There are days when I wake up in an excellent mood, but a piece of writing manages to sour it somehow. I do not know where to begin with this call for patent reform from “a major British inventor”. Mr Trevor Baylis, inventor of the wind-up radio (no, I’m not winding you up, thank you, I’ll be here all week), has used his fame as an eccentric and successful British inventor to call for the criminalisation of patent infringement. He comments:
“If I was to nick your car, which is worth £10,000, say, I could go to jail,but if I were to knick your patent, which is worth a million pounds, you’d have to sue me. And if I was a colossal company, or indeed another country, that had stolen your invention, how could you find a million pounds a day to take me to court?”
There are several things wrong with this statement. One of my pet-peeves is precisely this mindless tendency to equate physical theft with infringement of intellectual property. Everyone who has ever studied IP will have encountered this argument, and the answer is that ideas are non-rivalrous. If I steal someone’s car, he cannot use it, if someone “steals” Mr Baylis’ ideas, he can still use them. These concepts therefore require an entirely different type of enforcement.
To criminalise patent law would also have undesired consequences. Patents are awarded after an application process when the inventor can demonstrate that they have come up with a novel idea worthy of exclusive protection. Too often, there are patent applications for ideas that are not that novel, or in areas that are researched by several people at once. Just because someone managed to obtain patent protection before everyone else does not immediately turn every competitor into a thief.

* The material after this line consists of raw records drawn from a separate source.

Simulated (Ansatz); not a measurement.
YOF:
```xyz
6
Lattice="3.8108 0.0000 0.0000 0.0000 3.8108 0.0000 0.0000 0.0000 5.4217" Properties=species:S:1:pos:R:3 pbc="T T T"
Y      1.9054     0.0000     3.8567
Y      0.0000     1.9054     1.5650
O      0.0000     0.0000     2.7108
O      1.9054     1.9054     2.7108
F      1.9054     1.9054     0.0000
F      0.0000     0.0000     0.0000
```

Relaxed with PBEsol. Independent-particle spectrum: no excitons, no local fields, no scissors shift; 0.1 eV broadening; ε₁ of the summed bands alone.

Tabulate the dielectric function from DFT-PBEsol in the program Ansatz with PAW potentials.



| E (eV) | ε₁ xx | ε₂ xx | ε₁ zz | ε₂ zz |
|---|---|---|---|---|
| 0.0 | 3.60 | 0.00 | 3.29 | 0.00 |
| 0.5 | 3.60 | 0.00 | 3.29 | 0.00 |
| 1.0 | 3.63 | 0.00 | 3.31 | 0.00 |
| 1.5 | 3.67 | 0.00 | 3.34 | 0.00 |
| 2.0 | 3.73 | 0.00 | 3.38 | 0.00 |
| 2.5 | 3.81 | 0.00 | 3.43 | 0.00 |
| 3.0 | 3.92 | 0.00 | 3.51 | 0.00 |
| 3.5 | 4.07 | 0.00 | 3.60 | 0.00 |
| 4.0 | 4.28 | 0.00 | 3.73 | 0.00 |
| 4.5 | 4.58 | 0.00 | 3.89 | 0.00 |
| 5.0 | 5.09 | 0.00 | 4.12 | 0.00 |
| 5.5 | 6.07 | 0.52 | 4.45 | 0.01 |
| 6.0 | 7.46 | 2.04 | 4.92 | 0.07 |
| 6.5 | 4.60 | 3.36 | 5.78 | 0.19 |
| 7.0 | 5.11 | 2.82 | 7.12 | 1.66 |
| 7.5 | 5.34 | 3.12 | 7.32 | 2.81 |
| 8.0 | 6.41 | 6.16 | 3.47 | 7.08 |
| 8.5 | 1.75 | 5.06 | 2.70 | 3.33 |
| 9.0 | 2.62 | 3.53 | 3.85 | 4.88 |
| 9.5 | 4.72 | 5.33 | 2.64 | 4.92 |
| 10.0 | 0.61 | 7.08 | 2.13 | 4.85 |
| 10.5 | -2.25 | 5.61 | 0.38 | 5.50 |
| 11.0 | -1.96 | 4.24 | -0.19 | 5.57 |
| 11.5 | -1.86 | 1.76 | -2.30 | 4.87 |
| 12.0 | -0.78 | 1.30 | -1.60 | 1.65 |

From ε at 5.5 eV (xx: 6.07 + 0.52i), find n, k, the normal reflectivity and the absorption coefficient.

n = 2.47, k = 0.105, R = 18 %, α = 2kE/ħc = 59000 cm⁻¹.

And of course there is the issue of the viability of enforcing patent infringement criminally. We are well familiar with many stories where patent law has been applied unfairly, to reward patent abuse with criminal enforcement power would be disproportionate and unworkable.
I am a bit cynical, but I wonder if all of this talk about copyright piracy and patent infringement in the news recently is the result of an orchestrated campaign of IP maximalism. We seem to be on the upswing of protection once more after some years of relaxation, and the emerging picture, at least in the UK, is not pretty. If Lord Mandelson is behind this, we should be wary indeed.